Peter Paul Rubens, Assumption of the Virgin Mary, 1626

Dang, that's a lot of babies.

The Virgin Mary, according to the Roman Catholic Church and a number of other factions, did not die, but simply ascended directly to heaven at the end of her life. The image stems not from the Bible, but from a later tradition that took shape during the Middle Ages and grew in popularity in the sixteenth century. Peter Paul Rubens paints her surrounded by a host of angels, being borne up to heaven as the Twelve Apostles below react with various expressions of shock and awe. Her clothing billows grandly about her, and the faintest of haloes may be seen, which draws attention to her face. Holy rays of light issuing from the top right corner emphasize the diagonal lines of Mary's ascent, and the angels swirl around her in a flowing circular movement emphasized by the curve of the altarpiece itself.

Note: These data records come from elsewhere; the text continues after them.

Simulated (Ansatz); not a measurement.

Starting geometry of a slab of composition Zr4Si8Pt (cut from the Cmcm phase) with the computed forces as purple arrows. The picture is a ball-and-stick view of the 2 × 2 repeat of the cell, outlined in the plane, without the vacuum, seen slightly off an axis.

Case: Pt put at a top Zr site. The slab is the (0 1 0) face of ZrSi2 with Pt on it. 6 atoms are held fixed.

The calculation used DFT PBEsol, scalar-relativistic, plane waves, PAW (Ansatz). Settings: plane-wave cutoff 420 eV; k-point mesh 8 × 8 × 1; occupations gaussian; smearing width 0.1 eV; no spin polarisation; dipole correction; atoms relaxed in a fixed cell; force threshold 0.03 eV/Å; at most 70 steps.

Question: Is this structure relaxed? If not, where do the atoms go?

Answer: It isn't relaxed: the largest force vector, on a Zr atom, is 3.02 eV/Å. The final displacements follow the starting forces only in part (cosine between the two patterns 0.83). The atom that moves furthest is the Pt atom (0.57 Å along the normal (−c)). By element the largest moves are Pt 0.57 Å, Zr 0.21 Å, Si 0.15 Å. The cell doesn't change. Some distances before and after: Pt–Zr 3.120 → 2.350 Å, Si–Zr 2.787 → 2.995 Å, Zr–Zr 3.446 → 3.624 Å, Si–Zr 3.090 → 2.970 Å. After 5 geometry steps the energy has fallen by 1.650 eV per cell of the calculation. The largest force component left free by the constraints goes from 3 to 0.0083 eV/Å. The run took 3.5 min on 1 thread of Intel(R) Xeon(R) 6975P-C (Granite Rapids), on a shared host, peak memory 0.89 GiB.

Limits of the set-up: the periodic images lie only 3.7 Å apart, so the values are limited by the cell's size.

Rubens painted several variations on this subject over his lifetime. This particular version was created for the Antwerp Cathedral of Our Lady, which held a contest to design an Assumption altarpiece. Although some art historians disagree, the general consensus is that Rubens submitted two rougher models, with slight differences, and the final design (finished fifteen years after the competition was announced) reflects elements of both. 

The swarm of pudgy babies, or putti, supporting Mary, their chubby limbs detailed in fine Rubens style, melt in and out of wisps of cloud. Some sport bird or insect wings, and others have none at all. Several seem to be smiling and even laughing as they bear her up. The variety in their posing and expression keeps the space interesting without it becoming too crowded. The larger four angels, two of whom offer a crown of flowers to Mary, focus their complete attention on Mary to direct the viewer's eye to the center of their circle. At more than fifteen feet in height, the towering masterpiece commands attention and respect.